Wednesday, June 18, 2014

`I Know Every Book of Mine By Its Scent'

I guessed citrus, faint but discernable. The librarian concurred but narrowed her guess to orange. Perhaps, but I noted a hint of lemon, though not so strong as furniture polish; more attenuated, like the scent of a lemon cake baking two rooms away. She was almost ready to agree when she renewed her argument in another direction: “Have you ever smelled a tea rose?” I thanked her again for fetching the book, Isaac Bashevis Singer’s The Spinoza of Market Street (1961), a first edition in a library binding, accompanied by a fragrance that turned an old favorite into a multi-sensory experience. I’ll note one sentence in the collection’s title story. The main character, Dr. Nahum Fischelson, hears the calls of vendors in the Warsaw streets, including this: “`Gold, gold, gold,’ a woman who dealt in rotten oranges shrieked.” 
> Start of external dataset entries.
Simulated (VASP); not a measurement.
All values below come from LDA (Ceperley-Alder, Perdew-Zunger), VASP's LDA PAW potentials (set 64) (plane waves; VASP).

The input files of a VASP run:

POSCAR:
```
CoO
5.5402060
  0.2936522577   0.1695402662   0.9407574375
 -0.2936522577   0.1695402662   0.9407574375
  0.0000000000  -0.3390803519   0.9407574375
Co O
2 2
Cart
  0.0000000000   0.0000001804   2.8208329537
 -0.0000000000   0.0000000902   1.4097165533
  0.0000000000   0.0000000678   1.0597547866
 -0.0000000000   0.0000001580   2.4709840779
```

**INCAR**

A new book smells like a new refrigerator. That is, it doesn’t. A book’s scent is earned, and old books tend to smell musty or dusty, like the passage of time itself at the human scale. In 2009, a team of chemists analyzed old-book fragrance and concluded: “The aroma of an old book is familiar to every user of a traditional library. A combination of grassy notes with a tang of acids and a hint of vanilla over an underlying mustiness, this unmistakable smell is as much part of the book as its contents.” This sounds suspiciously like the more pretentious reaches of wine-speak (“steely minerality”), but the chemists say the scent originates in “several hundred identified volatile and semivolatile organic compounds (VOCs) off-gassing from paper and the object in general.” I must work “off-gassing” into conversation soon. 

The non-VOC scent most often encountered in library books is tobacco, sometimes accompanied by a spill of ash. The effect on a non-smoking, book-loving reader is sickening. Old books smell good to those of us at home in their company. Non-readers, no doubt, would be offended. On his first visit to the Bodleian, Charles Lamb reports: “I seem to inhale learning, walking amid their foliage; and the odour of their old moth-scented coverings is fragrant as the first bloom of those sciential apples which grew amid the happy orchard.” Lamb’s “moth-scented” coinage sounds scriptural. In 1801, while reading Duns Scotus, Coleridge declares in a letter to Southey, “I am burning Locke, Hume, & Hobbes under his Nose -- they stink worse than Feathers or Assafoetida [sic].” Whether Coleridge refers to the philosophers or their books remains uncertain, though I prefer the approach of a lesser writer, George Gissing, who has the title character in The Private Papers of Henry Ryecroft (1903), a semi-fictional version of himself, boast: 

“”…I know every book of mine by its scent, and I have but to put my nose between the pages to be reminded of all sorts of things. My Gibbon, for example, my well-bound eight-volume Milman edition, which I have read and read and read again for more than thirty years – never do I open it but the scent of the noble page restores to me all the exultant happiness of that moment when I received it as a prize. Or my Shakespeare, the Great Cambridge Shakespeare—it has an odour which carries me back yet further in life.” 

Ants, who communicate by emitting and reading smells, would understand. Imagine a vast catalogue of bookish scents: “Ah, yes, I smell the Burton. The McLean edition, 1826. Two volumes.”